'Stable Video Diffusion', The Rise Of Video Diffusion Revolution, Starting With Memes

Create stunning images with just a few words was a dream back in the days before AI.

Thanks to the advancements of the technology, generative AI products that use large language models show how computers can imagine things, and create something out of nothing. Stability AI is one of the notable players in the field.

Having created Stable Diffusion, a revolutionary technology that can generate realistic and high-quality images from any text input, the company steps up to a whole new level with the introduction of Stable Video Diffusion.

Just like what the name suggests, it uses AI to generate videos by reversing a noisy diffusion process that transforms a video into random noise.

Stable Video Diffusion (SVD) a type of generative model that can learn to invert this process and produce videos from images.

Stability AI introduces two AI-powered video generator models, made to serve different purposes.

Today, we are releasing Stable Video Diffusion, our first foundation model for generative AI video based on the image model, @StableDiffusion. As part of this research preview, the code, weights, and research paper are now available.

Additionally, today you can sign up for our… pic.twitter.com/0MbV5DDPt2
— Stability AI (@StabilityAI) November 21, 2023

First of, is the standard SVD, which can generate 14 frames of video. The second, is SVD-XT, which can generate 25 frames of video.

The frames per second can be customized between three and 30 frames per second at a resolution of 576×1024.

Typically, videos the AIs create span between 2 to 4 seconds, in MP4 format.

"This state-of-the-art generative AI video model represents a significant step in our journey toward creating models for everyone of every type,” the company said.

The company introduced the two AI models for research purposes only, and those who wish to the video diffusion have to contact Stability AI to request waitlist access.

This happens because the AIs are somewhat experimental.

"The generated videos are rather short (four seconds), and the model does not achieve perfect photorealism," explained Stability AI.

"The model may generate videos without motion, or very slow camera pans. The model cannot be controlled through text. The model cannot render legible text. Faces and people in general may not be generated properly."

On the company’s Hugging Face page, it admits that Stable Video Diffusion is still limited.

Regardless, "we have found these models surpass the leading closed models in user preference studies," said Stability AI.

According to reports, the text-to-video tool was trained on a dataset of millions of videos which were then fine-tuned on a smaller set.

For its video model, Stability AI said that it used "publicly available" data, meaning that it only used data that can be found on the internet.
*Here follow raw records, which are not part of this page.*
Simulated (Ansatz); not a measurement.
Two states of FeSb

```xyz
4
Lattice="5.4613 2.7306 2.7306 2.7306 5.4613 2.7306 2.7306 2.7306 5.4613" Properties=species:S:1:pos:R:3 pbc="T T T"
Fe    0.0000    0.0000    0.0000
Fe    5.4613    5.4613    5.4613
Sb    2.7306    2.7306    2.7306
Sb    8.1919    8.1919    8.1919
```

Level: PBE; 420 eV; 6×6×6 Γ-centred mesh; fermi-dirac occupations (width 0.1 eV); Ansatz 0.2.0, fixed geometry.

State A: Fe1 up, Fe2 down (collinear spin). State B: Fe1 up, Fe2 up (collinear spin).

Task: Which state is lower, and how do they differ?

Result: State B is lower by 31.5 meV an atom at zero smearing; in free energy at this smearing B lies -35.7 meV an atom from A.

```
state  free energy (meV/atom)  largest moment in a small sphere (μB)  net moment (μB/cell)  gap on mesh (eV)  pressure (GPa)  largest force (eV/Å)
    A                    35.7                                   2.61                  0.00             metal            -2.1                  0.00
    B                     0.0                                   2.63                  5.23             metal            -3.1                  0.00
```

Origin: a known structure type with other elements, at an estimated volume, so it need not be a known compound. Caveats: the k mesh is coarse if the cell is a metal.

Stable Video Diffusion will be looking to compete with the likes of Pika, which pretty much does the same thing.

These AIs, including Runway's, started a video diffusion revolution on the web, where people are using the tools to bring their favorite memes to life.

With the tools, users are simply uploading memes, which are literally snapshot of reality pulled out of context, and reimagine them.

And the results speak for themselves.

Some can be spooky, some are outrageous, and some are indeed interesting.